Katie

Can I rant here breifly amongst friends who won't think I'm crazy??

I was at my sisters today and my 7yo first grade public schooled
nephew came home. My sister in law who is neither his mother or in
anyway in charge of him (I was babysitting) demanded that he come
inside immidiatly and do his homework. He didn't want to (hates
school, hides his homework to avoid doing it). So she told him if he
didn't she would call his mom and tell her and that he would be
grounded and not be able to go to the school skating party tomorrow.
He went to his room to get away from her (I would have too) She
followed him and ragged on him them went and got into her backpack
and dragged out his homework and took it to him. When my sister came
home SIL ran out to tell her the punishment she had already set up
and my sis went along with it.

All afternoon his parents halfheartedly demand that he go sit down
and do his homework or else he won't be able to go. This drags on
for more than an hour. Finally I'm tired of it so I finally offer to
sit down with him and help him through it.

First was spelling/vocab. He has 12 words he's supposed to write
them into sentences. I help him come up with sentences. He has no
problems with the words or sentence structure just has a really hard
time deciding on a sentence. he gets very frustrated several times
and screams that he hates it. I tell him I understand. That it's
tedious and boring. As a break we go onto the math homework. he
quicky works the 5 or 6 double diget subtraction problems no prob.
Then there is the 'story problem'. I've helped him with these
before. They suck!! Just going through them makes it very obvious
why kids are so afraid of math...

John picked some apples. His mother gave him 5 apples. Now he has
nine apples. How many apples did John pick?
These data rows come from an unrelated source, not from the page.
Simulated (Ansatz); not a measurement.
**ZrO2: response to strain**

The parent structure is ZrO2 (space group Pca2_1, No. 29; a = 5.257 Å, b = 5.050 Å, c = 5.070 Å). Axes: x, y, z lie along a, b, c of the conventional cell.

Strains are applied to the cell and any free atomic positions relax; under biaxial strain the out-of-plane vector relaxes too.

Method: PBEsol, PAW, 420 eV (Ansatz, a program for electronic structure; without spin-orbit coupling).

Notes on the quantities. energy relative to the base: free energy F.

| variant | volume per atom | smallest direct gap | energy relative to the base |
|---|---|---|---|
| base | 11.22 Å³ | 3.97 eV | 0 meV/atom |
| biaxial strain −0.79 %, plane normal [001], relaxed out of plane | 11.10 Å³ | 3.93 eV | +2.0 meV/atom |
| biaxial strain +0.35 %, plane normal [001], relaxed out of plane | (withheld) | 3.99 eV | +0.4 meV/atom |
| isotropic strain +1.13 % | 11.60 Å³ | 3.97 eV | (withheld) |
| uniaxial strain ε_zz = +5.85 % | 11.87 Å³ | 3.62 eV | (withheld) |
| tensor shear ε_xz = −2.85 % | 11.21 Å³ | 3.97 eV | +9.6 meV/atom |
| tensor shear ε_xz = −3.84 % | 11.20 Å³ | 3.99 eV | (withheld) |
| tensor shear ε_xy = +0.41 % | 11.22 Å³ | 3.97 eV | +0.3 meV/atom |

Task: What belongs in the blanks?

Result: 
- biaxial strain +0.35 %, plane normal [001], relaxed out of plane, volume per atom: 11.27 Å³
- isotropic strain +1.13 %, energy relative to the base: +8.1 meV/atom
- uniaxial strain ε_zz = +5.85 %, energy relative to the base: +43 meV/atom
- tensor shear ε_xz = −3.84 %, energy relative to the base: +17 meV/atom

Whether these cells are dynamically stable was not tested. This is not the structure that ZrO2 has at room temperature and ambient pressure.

Simple. 4, and my nephew knew that right off no problem. The catch
here is they have to tell them how they know. The paper looks like
this...

Thought___________
Information_________
Method____________
Solution____________

None of this is clear to me as an adult. I had no idea what they
could possible want in these spaces. Apparently it goes like this.
Thought is the opperation. he chose + which seems appropriate if you
read the problem because no one is taking anything away they are
adding. For 'Info' they put in the numbers. His were 5 and 9.
Method they are supposed to write the problem. So he wrote 5+9.
Then In solution they write the problem and the answer. 5+9=4.
Obviously this is not right. My option here is to either point this
out or let the teacher point it out. Either way someone is pointing
out he's wrong. When in fact the problem is just worded horribly for
a 7 yo. So I asked him "is 5+9 4? He says no 5+9=14. So he decides
the answer must be 14. At this point he's so far from the original
question that this seems correct. So I showed him how to plug 14
back in to see if it was the right answer and he immidiatly saw that
it wasn't. So then he screams some more and throws the paper and is
mad at the world.

No wonder they think it's hard. They took a perfectly logical easy
question that he could do in his head and made it so hard that he
came up with two wrong answers and got so frustrated he 'wouldn't' do
it. The fact is the 'easiest' way to solve this problem is X+5=9. I
pointed this out to my sister and she actually wrote a note to the
teacher on the homework paper asking why her 7yo is expected to know,
understand, and explain algebra. She hates the school and the
teacher. I wish she would wake up and just pull him out. He threw a
fan across the living room the otherday because the teacher called
him Sidney-poo in front of the whole class. Last year they had him
in remidial reading because he didn't like to read in front of
everyone (oh and in remidial reading he had to read in front of
everyone which only made things worse) It's sad to see the schools
crushing this creative, once happy kid.

*sigh*

Thanks for bearing with me through this. I needed to vent.

Kaite

Joylyn

i feel so bad for this kid and all the other kids in this situation....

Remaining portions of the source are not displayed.